The blog was written to be accessible by the wider IATI community, so avoids many of the technical details of how we use specific agile processes. For example, we use daily standups, sprint boards and more to manage our work. These processes are under continual review and we aim to be as flexible as possible while maintaining a high standard of work.
In terms of pyIATI, it seems there is some confusion as to what it is. Rather than a specific tool the core focus has, as mentioned previously, been to create a software library to act as a reference implementation of ‘The Standard’. Other tools may then be built upon the library without having to worry about the complexities and issues introduced in historic Standard versions (each of which greatly increases implementation difficulty). It should also be noted that pyIATI will by no means be feature-complete by the end of our current set of sprints.
The project, as required in the workplan section 3A, is based on input from a range of people. This includes feedback from the TAG; the business analysts in the tech team; our past and present experiences of the many codebases we have to maintain; and general feedback about the future of IATI. This input was analysed to come up with the range of user stories as mentioned in the blog post. In total we came up with 50 stories that we ranked using the MoSCoW method, leaving 7 essential features based on 27 user stories. These were added to an internal Trello board and have been used to guide the direction of development.
During development of pyIATI, we’re working to engineer good code through use of test-driven development, documentation, consistent linting, human-readable variable names, SOLID principles and more. Each of these are frequently missing from existing IATI code for a number of historical reasons. With the requirements of the present and future we need to look at how to provide, not for 50 or 500 publishers but for 5000 or 50,000.
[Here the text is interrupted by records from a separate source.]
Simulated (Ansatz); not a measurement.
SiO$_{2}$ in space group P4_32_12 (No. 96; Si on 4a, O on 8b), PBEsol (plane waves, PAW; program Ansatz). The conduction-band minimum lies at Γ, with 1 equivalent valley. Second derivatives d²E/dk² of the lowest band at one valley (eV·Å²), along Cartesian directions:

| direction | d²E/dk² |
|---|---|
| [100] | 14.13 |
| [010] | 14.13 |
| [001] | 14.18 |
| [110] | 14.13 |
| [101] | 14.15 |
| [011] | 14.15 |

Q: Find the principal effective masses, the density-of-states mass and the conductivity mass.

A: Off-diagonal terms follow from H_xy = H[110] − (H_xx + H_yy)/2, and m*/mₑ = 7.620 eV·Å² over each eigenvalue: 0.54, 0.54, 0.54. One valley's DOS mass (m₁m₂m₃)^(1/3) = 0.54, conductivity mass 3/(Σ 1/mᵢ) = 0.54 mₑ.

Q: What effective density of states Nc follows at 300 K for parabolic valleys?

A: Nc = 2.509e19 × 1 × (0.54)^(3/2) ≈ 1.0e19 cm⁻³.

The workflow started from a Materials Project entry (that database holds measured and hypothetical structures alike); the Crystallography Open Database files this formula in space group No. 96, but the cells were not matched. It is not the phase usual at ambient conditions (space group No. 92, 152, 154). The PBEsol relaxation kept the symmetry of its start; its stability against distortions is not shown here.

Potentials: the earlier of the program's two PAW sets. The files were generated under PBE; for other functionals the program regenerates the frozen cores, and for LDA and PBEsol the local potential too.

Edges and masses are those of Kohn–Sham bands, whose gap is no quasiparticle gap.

Take the Dashboard, for example: it is built with an architecture that is unable to scale much further without having to sacrifice key features such as daily updates - even now it can take over 48 hours for it to update after publishing new data. pyIATI is designed to streamline processes and act as a new architecture that will be able to scale for the future in a way that current tools cannot.
Hopefully this gives a bit more information than could be reasonably conveyed in the blog post. There is due to be another post in the near future providing even more detail as to why pyIATI is so vitally important for the continued success of IATI. This will go into more detail than has been provided here - if there are any more questions we could look to answer them there.